0
votes

I'm just debugging a very strange issue with mobile client getting stuck while downloading a file from my HTTP server. The client is running on a Sierra Wireless Q2687 GSM module.

Each time the transmission hangs after exactly 13480 bytes (10 packets, 1348 worth of payload each). I only see this problem with the GSM module mentioned above, other clients work well.

I've done some Wireshark debugging to note the following:

  • last packet from server to client has a (relative) sequence number of 12133 with 1348 bytes of payload
  • client then ACKs the packet, sending ACK sequence number of 13482, which is off-by-one compared to expected 12133 + 1348 = 13481
  • after that ACK, server sends no more packets at all and connection is stuck (I'm sure nginx has more data to send, checked).

So, for me it looks like a Sierra Wireless TCP stack off-by-one bug - ACK'ing more data that has actually been received.

Questions:

  • can anyone confirm, that ACK'ing with sequence number higher than the highest (received sequence number + length) violates the TCP specification?

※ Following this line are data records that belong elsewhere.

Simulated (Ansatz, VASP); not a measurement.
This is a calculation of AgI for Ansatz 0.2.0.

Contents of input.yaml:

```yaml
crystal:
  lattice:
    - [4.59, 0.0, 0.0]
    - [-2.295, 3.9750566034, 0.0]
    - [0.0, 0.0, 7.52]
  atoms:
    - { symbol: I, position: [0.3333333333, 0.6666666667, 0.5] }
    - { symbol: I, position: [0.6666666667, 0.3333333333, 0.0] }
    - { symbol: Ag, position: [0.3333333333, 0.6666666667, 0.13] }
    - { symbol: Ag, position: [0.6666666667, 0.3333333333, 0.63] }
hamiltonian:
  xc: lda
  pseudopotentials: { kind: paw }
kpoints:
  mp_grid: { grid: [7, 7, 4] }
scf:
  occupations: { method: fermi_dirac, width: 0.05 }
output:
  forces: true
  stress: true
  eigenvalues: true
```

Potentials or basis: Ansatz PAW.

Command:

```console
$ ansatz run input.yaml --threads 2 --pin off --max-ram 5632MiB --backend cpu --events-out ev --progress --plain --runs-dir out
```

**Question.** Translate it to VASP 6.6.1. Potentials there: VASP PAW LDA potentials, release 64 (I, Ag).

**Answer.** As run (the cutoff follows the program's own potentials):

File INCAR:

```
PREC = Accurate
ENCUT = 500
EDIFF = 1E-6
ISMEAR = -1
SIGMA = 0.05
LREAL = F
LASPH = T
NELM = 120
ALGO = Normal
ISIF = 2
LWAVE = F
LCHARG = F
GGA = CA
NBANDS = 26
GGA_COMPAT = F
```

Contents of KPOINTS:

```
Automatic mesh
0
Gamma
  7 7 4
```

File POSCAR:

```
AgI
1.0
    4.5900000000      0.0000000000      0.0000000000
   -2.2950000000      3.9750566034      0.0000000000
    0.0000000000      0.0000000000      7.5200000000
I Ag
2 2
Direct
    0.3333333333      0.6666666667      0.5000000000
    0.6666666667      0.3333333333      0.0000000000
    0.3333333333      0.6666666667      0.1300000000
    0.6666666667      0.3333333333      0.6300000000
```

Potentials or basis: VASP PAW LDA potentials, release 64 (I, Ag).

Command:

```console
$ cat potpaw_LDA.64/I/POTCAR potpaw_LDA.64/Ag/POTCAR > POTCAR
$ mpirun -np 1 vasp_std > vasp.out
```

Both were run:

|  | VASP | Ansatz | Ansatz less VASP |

  • given the above is true, how does Linux TCP stack handle such a situation? (TCP stack source code is a bit hard to follow without prior experience, so pointers to particular checks in the source code are more than welcome).

1
If you don't get an answer here, maybe also try linux.stackexchange.com - Peter Cordes

1 Answers

1
votes

can anyone confirm, that ACK'ing with sequence number higher than the highest (received sequence number + length) violates the TCP specification?

If a packet has a FIN flag set then the ACK to the packet will be sequence+1. So it might just be that you've missed this flag. This would also explain that you don't see any more data because FIN means that no more data will follow (i.e. end of connection).

If there was no FIN flag than this would indeed be invalid and I assume that the kernel would simply discard the invalid ACK.